It is this use of the Positive Will in the direction of “getting around” difficult circumstances that marks the genius in any line of human work. This was the true inner meaning of Napoleon’s celebrated, though much misunderstood saying: “Circumstances! I make circumstances!”

Make them indeed he did — but out of the materials before him — the materials of the opposing circumstances. He used the enemy’s material with which to fashion his own Circumstances. He lived on the enemy’s rations. He took the enemy’s material before him, and shaped it to his own ends.

“There is no chance, no destiny, no fate,
Can circumvent, or hinder, or control
The firm resolve of a determined soul.

Gifts count for nothing. Will alone is great;
All things give way before it soon or late.
What obstacle can stay the mighty force
Of the sea-seeking river in its course,
Or cause the ascending orb of day to wait?

Each well-born soul must win what it deserves,
Let the fools prate of luck. The fortunate
Is he whose earnest purpose never swerves,
Whose slightest action, or inaction
Serves the one great aim. Why, even Death itself
Stands still and waits an hour sometimes
For such a Will.”

Many obstacles may be overcome by battering them down — but he who understands only this mode of attack is but half-armed. One conception of will would glorify the militant billy goat who butts down what he can, but beats out his brains when he comes to the stone-wall.
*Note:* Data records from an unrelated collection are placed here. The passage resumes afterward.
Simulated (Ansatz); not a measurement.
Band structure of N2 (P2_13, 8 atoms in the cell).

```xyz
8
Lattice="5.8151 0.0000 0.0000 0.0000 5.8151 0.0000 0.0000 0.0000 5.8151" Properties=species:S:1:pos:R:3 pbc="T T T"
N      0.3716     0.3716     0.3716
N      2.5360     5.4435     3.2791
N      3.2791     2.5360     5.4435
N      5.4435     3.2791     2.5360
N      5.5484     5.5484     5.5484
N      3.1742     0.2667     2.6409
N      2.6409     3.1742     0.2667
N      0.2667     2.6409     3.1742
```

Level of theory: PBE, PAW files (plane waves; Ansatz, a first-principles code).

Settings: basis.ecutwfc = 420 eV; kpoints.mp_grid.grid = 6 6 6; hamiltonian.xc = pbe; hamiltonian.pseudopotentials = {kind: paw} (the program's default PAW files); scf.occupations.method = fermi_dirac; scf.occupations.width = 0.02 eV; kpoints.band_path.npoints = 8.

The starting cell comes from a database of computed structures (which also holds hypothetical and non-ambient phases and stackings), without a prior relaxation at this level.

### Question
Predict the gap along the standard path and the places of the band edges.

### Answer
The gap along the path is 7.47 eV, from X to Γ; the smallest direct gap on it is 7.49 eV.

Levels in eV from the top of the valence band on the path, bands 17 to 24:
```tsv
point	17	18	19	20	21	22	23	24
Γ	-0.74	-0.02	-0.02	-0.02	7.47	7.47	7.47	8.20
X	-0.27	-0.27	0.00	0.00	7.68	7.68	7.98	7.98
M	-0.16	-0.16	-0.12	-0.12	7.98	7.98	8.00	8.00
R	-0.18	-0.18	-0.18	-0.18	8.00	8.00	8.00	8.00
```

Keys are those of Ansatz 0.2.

There are other animals who show far more Will than does the goat, by recognizing the futility of the “butting-down” when applied to stone-walls, but who get on the other side of the walk by burrowing under; jumping over; going around it; or else searching until a hole or weak place is found, through which they force their way.

And, friends, every stone-wall has its apertures or weak places, if we have the will to search for them instead of lying down in despair, or else beating out our brains against the stones. Do not think for a moment that this is weakness, or surrender of Will — it is the use of Damascus Steel quality of Will.”